Scenario Decision Path
Use this workflow when a question describes a questionable transaction, communication, or representative action.
flowchart TD
A[Identify the activity] --> B{Customer-facing, trading, banking, or internal?}
B --> C[Identify applicable supervision procedure]
C --> D{Was approval or review required before action?}
D -->|Yes, not obtained| E[Stop or correct activity and escalate]
D -->|Yes, obtained| F[Check whether approval was informed and documented]
D -->|No| G[Review for red flags and records]
F --> H{Any customer harm, misleading content, conflict, or suspicious activity?}
G --> H
H -->|Yes| I[Investigate, document, remediate, and escalate]
H -->|No| J[Document review under firm procedure]
I --> K[Consider broader pattern and control weakness]
High-Value “Can You Do This?” Checklist
Use this as a self-test after content review.
Supervision and Procedures
- Can you identify the principal’s duty in a scenario without being distracted by the representative’s intent?
- Can you distinguish review, approval, escalation, investigation, and record retention?
- Can you detect when a firm procedure is inadequate or not followed?
- Can you identify conflicts in delegated supervision?
- Can you choose an answer that documents resolution rather than only “monitoring” the issue?
Customer Accounts and Sales Practices
- Can you determine whether account information is sufficient for approval?
- Can you identify unauthorized discretion?
- Can you detect excessive trading from pattern facts?
- Can you identify unsuitable concentration or product switching?
- Can you recognize red flags involving seniors or vulnerable investors?

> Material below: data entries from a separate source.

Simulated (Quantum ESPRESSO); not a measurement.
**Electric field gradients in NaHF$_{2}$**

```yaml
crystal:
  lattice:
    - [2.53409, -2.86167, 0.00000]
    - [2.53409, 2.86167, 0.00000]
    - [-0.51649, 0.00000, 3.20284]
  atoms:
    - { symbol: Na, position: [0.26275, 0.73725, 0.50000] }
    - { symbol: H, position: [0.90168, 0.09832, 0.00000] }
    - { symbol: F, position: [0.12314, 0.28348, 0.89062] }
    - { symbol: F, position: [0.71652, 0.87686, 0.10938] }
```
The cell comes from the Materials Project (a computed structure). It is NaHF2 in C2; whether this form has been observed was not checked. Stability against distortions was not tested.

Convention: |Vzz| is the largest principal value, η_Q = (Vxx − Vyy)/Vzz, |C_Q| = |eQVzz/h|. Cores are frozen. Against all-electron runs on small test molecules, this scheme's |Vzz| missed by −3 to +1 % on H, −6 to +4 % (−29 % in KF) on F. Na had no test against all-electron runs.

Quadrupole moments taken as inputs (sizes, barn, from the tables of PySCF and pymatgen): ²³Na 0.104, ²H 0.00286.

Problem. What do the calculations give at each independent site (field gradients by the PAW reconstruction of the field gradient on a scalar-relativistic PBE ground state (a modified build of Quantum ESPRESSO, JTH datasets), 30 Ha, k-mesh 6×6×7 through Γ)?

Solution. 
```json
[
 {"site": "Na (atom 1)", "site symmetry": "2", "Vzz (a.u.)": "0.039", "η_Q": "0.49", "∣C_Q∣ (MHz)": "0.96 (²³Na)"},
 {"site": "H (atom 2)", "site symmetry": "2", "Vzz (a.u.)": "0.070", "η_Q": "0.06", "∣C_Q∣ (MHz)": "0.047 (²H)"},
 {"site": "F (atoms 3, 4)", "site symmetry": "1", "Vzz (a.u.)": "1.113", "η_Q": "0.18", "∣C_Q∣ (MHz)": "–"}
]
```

- Can you explain why customer consent does not always cure a violation?
Communications
- Can you classify a communication by audience and use?
- Can you identify misleading claims, omissions, and promissory language?
- Can you determine when principal approval or review is needed?
- Can you apply content standards to social media and electronic communications?
- Can you spot performance advertising problems?
Trading and Market Conduct
- Can you recognize front running, manipulation, trade errors, and order handling failures?
- Can you identify when a trading pattern requires escalation?
- Can you distinguish customer instruction from representative discretion?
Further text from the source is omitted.